Alex Sharp <[email protected]> wrote:
> Ok, thanks a lot for the for the patch attempt and subsequent in-depth
> explanation. I know this thread is long-lived and a bit confusing,
> mostly because I've seen two different sets of scenarios that yield
> the same result, which is that unicorn does not restart.
No problem, I'm here to help and mutt makes it easy to follow long threads :>
<snip>
> I thought that setting the Unicorn::HttpServer::START_CTX[0] in my
> unicorn config had solved the first scenario (pegged cpu), but I found
> a new occurrence of it today, and I now have some new strace output
> for this scenario (strace -v):
>
> select(4, [3], NULL, NULL, {60, 727229}) = 0 (Timeout)
> wait4(-1, 0x7ffffd70f72c, WNOHANG, NULL) = 0
> clock_gettime(CLOCK_REALTIME, {1313708081, 720757662}) = 0
> fstat(8, {st_dev=makedev(202, 1), st_ino=39806, st_mode=S_IFREG,
> st_nlink=0, st_uid=1001, st_gid=1001, st_blksize=4096, st_blocks=0,
> st_size=0, st_atime=2011/08/18-14:32:10, st_mtime=2011/08/18-14:32:10,
> st_ctime=2011/08/18-22:54:06}) = 0
> clock_gettime(CLOCK_REALTIME, {1313708081, 721131305}) = 0
> fstat(10, {st_dev=makedev(202, 1), st_ino=45370, st_mode=S_IFREG,
> st_nlink=0, st_uid=1001, st_gid=1001, st_blksize=4096, st_blocks=0,
> st_size=0, st_atime=2011/08/18-14:32:10, st_mtime=2011/08/18-14:32:10,
> st_ctime=2011/08/18-22:54:05}) = 0
> clock_gettime(CLOCK_REALTIME, {1313708081, 721290800}) = 0
> select(4, [3], NULL, NULL, {565, 34005}) = 0 (Timeout)

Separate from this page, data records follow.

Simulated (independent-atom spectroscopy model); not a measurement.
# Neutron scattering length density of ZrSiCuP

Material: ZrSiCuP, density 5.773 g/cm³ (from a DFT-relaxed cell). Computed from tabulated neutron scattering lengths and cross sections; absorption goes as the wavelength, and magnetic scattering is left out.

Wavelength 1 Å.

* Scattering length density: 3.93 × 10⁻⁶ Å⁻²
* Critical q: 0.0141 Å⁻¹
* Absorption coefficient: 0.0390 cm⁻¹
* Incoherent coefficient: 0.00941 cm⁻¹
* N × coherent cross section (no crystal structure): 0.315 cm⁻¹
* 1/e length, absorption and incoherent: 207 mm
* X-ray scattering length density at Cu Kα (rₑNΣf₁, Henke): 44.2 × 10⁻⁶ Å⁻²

<snip> OK, this looks good from the system call level in the main
thread of the master process:
I can see that from select() timing out despite being called with
long intervals. I don't see workers dying, either...
Can you add "-f -e '!futex'" to the strace invocation so we see
all the threads? You can also add '-T' to get timing information
to see how long each syscall takes or '-tt' to get timestamps
in strace if you think it's useful.
Since the main thread doesn't appear to be doing much, it's
probably a child thread somewhere...
Also, I assume you're using preload_app? If you are, do you see this
issue with preload_app=false? I suspect there's some background thread
that could be running in the master process taking up all the CPU time.
Unicorn itself never spawns background threads.
Basically anything you can tell use about the app, the configuration,
and which gems/libraries would be useful.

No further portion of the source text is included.